By Sahar Chmais
In a rare occurrence, Hays County Commissioners were in sync on a decision opposing the language of a bill that would affect groundwater conservation rules in Hays County.
Constituents have sent letters to County Judge Ruben Becerra and commissioners Lon Shell, Walt Smith and Debbie Ingalsbe opposing HB 4618, according to the commissioners. This bill was created to improve the Hays Trinity Groundwater Conservation District’s (HTGCD) ability to measure water usage, protect water quality, clarify the definition of a Connection Fee and give the district authorization to shift the district’s funding from a growth or development-based connection fee system to a production rate system.
Although commissioners were in favor of a bill that would support the conservation of water earlier this year, Smith said that “the devil is in the details” in regards to the wording of the bill.
HB 4618 would give districts the ability to require permitting, metering and production fees on residential wells that were established after Sept. 1, 2001, under chapter 36 of the Texas Water Code. District 45 St. Rep. Erin Zwiener issued an apology on social media stating that her office is aware of a drafting error in the bill in regards to the well establishment date.
“Neither I nor the HTGCD board have any intention of requiring permitting, metering, or production fees on residential wells that are already operational,” Zwiener’s statement read. “We also do not have any intention of requiring permitting or production fees for agricultural wells. The drafting error is the use of the date of September 1, 2001 instead of September 1, 2021. We will be releasing a committee substitute that corrects the error before the hearing.”
Smith sent Zwiener a letter on April 12, stating two main issues that will negatively affect residents.

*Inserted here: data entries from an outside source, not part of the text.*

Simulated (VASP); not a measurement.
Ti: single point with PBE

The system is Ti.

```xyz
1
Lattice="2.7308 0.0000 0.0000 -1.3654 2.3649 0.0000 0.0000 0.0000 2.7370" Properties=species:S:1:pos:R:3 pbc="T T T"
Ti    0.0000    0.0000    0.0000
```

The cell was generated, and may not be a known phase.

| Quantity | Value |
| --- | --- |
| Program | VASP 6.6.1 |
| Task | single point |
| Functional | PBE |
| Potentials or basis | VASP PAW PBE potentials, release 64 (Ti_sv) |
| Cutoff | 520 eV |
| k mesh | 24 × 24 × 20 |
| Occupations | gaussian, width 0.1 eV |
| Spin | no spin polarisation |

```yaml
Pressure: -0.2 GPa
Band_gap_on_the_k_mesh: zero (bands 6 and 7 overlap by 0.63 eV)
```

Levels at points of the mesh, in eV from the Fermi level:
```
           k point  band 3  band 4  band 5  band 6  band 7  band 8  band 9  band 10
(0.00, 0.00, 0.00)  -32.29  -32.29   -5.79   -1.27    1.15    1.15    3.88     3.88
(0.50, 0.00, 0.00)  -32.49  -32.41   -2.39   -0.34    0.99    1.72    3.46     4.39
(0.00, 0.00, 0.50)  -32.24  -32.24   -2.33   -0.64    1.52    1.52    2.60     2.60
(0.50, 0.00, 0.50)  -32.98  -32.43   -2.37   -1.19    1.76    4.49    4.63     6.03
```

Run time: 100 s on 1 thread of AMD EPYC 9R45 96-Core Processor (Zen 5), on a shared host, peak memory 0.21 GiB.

One issue was with the timetable, as to not penalize residents who have lived in Hays County before Sept. 1, 2021.
“New development and additional wells are coming to Northwestern Hays County,” Smith wrote, “and possibly penalizing those who are already here and operating under the rules which were in place when they put in their infrastructure would seem arbitrary at best.”
Hays County is one of the fastest-growing counties in the country and water in Central Texas is a precious resource. Preserving water rights and availability for residents in the dramatically increasing population was one of the main intentions, Smith explained.
Besides the penalization of residential wells, Smith took issue with another section of the bill which would also affect agricultural water use by mandating metering agricultural wells.
“I believe that as private property owners in Texas, we have a duty to preserve our resources,” his letter read, “and no one is better at that stewardship than the farmers and ranchers who earn their living from the land on a daily basis.”
While Smith said he is in support of incentivized programs funding the metering of wells for producers to assist them in establishing their historical usage, a mandate would be problematic.
A bigger issue the county faces is the thousands of homes coming to the area, which have a greater impact on the aquifer than the establishment of certain agricultural uses, Smith explained.
Commissioners unanimously voted to oppose HB 4618 as it is currently written, for that is in the best interest of Hays County residents, stated the resolution.